With so much interest in the “How to Fail: 25 Secrets Learned through Failure” post, I thought it would be valuable to revisit the lessons to point out underlying themes. Perhaps eventually we’ll be able to condense the twenty-five lessons (thanks for Matt for the thought)

One of the core lessons behind “How to Fail” concerns our quest for optimization; we regularly grossly misjudge the costs and benefits of attempting to optimize our decisions. We use too much data, spend too much time planning and misjudge the opportunity costs of optimization. We regularly analyze data, structure decisions and make plans without benchmarking our past decision-making processes and results. We spend too much time answering the questions we know and too little time considering what questions we aren’t asking. Far too often we make unrealistic and unpractical attempts to foresee the future; even worse is that we create create plans without the flexibility to make easy changes or the redundancy to survive.

We regularly over-optimize even though we are usually wrong at predicting the future; and we attempt it again, and again, and again.

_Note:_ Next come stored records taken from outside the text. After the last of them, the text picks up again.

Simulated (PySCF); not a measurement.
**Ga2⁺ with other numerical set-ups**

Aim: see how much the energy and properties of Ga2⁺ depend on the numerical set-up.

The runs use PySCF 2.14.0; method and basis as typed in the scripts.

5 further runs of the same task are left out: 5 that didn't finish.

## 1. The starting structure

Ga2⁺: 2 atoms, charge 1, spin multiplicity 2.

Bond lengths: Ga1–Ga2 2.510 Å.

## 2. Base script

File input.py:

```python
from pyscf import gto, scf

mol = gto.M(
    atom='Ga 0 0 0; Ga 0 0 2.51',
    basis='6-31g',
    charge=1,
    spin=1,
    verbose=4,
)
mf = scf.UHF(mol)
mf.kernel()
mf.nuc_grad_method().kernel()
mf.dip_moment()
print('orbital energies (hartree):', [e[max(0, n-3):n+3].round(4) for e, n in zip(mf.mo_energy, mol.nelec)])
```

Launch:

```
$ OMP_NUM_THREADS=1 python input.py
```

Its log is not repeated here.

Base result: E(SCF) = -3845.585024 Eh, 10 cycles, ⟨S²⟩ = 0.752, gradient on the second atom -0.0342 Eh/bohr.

We are seeing the results of over-optimization crop up in the current economic environment: over-leveraged businesses, over-leveraged consumers, short term decisions and quarterly-focused profit maximization, all shaped by our incentives to optimize and the timing misalignments between risks and rewards. [1] Our attempts at local maximization create global minimization.

Can we develop better guides and practices to help us identify over-optimization? Can we learn from our mistakes?

I’m trying to learn from my mistakes and heed my own twenty-five lessons. In your experiences, what would be your #26?

[1] I’m not saying it’s the ultimate cause, just one of the factors….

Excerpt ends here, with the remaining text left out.